"Yes, our life is a rich tapestry of vomit."
It's happened. Enough of my high school friends now have children (and not just babies but actual kids) that the Christmas party has a distinctly different atmosphere. Not entirely different. We still tell stories that start "Remember when you were so drunk that...", but we hushed up whenever a child came into the room for boo-boo kisses, DVD help or nourishment.
One of my friends opined that we were actually very good kids for all the naughty secret things we did, and she thinks we should have acted worse. It's an interesting question--if you put morals aside for the moment and focus on the utilitarian. I guess today's results indicate that we were "good kids," since everyone is intact and most of us went to college, own homes, are happily married and have kids. You certainly have to wonder how much more we could have gotten away with before serious cracks appeared in the veneer. And don't come away from this thinking that all the memories that hold us together are memories of debauchery--we had a lot of innocent fun, too.

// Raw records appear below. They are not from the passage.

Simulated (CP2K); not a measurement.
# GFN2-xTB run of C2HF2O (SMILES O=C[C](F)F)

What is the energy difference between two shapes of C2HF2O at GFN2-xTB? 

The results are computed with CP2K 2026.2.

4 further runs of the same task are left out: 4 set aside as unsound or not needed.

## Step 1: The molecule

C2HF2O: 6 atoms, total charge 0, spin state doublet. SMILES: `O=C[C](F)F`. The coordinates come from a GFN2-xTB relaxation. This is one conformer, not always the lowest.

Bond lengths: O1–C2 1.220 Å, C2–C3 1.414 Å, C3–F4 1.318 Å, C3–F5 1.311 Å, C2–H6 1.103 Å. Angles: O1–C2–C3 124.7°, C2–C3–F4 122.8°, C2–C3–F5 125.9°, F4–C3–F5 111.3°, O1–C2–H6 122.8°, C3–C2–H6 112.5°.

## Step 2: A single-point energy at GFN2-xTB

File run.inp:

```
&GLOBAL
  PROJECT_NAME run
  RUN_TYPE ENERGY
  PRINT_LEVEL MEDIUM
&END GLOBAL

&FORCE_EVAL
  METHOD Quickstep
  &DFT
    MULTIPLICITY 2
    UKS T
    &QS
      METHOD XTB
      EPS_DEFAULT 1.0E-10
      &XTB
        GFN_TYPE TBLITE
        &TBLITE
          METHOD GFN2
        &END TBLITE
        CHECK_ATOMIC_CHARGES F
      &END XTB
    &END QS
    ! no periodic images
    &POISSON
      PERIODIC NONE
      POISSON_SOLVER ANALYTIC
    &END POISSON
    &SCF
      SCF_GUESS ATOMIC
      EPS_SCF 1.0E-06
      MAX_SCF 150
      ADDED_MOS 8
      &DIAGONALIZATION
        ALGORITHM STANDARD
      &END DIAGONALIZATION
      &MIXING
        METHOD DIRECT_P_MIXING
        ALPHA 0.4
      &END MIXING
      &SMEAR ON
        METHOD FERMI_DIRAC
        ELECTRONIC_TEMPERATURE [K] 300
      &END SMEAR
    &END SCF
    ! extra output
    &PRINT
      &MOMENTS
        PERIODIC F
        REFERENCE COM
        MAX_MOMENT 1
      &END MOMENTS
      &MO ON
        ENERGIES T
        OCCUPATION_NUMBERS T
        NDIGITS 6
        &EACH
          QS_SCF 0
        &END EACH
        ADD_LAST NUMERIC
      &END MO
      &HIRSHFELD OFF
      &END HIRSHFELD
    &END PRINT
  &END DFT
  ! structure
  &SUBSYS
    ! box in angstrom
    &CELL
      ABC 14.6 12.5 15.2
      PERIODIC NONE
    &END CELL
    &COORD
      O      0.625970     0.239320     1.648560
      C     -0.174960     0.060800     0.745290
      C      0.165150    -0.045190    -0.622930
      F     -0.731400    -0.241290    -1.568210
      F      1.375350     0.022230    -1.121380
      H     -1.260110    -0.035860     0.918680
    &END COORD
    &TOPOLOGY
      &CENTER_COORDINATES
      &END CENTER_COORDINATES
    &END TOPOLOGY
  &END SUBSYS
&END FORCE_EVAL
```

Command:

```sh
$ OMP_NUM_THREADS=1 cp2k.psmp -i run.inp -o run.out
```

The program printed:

In A Tree Grows In Brooklyn, Francie's Aunt Sissy expresses regret about all the lovers she has had, and wishes her husband Steve had been "the first and only one." Her sister (Francie's mother) says "Woman talks that way...it means she's going into the change of life....If she never had any lovers, she kicks herself around when the time comes, thinking of all the fun she could have had, didn't have, and now can't have. If she had a lot of lovers, she argues herself into believing that she did wrong and she's sorry now. She carries on that way because she knows that soon all her woman-ness will be lost...lost."
And I think something similar is happening here. We're still years away from menopause, but never again can we dip more than a toe into reckless irresponsibility. It's the wonderful thing about parenthood and the awful thing about parenthood--the job you can't quit.